No, our employment level continues to climb gradually as we've increased production. And I don't want to look too far ahead, but that will be our goal as the market continues to come back to heal.

Craig R. Kennison - Robert W. Baird & Co. Incorporated, Research Division

And then just as you look at the production mix, sometimes we would look to the backlog to say that'll be a rough mix of what your production will be. But Randy, based on your comment that there are some forward orders from dealers trying to get a spot in line, is it probably the case that your A backlog is a little bit over-representative of what you're producing from a mix standpoint?

Randy J. Potts

The gas A backlog is probably the furthest out, yes.

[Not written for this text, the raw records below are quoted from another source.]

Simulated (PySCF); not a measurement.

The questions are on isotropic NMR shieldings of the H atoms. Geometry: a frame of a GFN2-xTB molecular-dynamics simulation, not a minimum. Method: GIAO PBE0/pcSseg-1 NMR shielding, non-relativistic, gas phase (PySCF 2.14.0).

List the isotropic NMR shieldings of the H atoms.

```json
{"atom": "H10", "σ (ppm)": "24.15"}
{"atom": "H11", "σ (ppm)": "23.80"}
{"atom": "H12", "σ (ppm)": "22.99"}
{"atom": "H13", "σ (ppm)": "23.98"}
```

Craig R. Kennison - Robert W. Baird & Co. Incorporated, Research Division

And then my last question, Sarah, any LIFO impact on gross margin in the quarter?

Sarah N. Nielsen

That's -- it's a very fair question. We do that analysis on an annual basis and yes, there was a LIFO impact. It's very similar actually to what we experienced a year ago in the same quarter. So on a year-over-year basis, not a notable item. But on a sequential basis, a relevant component. Kind of a similar to some of the commentary I had on my previous question, the material side of our cost structure, we have not seen inflation on a year-over-year basis. And then adding to that, the lower costs associated with us on a standard, variable and fixed overhead perspective and our average hourly rate with hiring more newer employees, all in, we have a deflation environment year-over-year. So when you look at an annual basis, we had a LIFO reduction in our reserve of over $1 million. So very fair question.

Operator

[Operator Instructions] And our next question comes from the line of David Whiston with Morningstar.

David Whiston - Morningstar Inc., Research Division

Can you say what your capacity utilization was for the quarter?

Randy J. Potts

We currently calculate it at just a little over 70% utilization, roughly 70%, maybe slightly north.

Sarah N. Nielsen

And maybe just to say for informational purposes, similar to what we've said on previous conference calls, that's a physical plant look at our capacity, but we are working -- from the standpoint of our labor resources, everyone is working and there's a lot of areas working overtime. So we are utilizing all of the facilities. But we have the ability to run faster on a prospective basis if we continue to see the ramp, and that is the goal and objective based on the demand we see out there.

Randy J. Potts

Yes, we use the final assembly process, our final assembly lines as our constraint. That's how we measure it.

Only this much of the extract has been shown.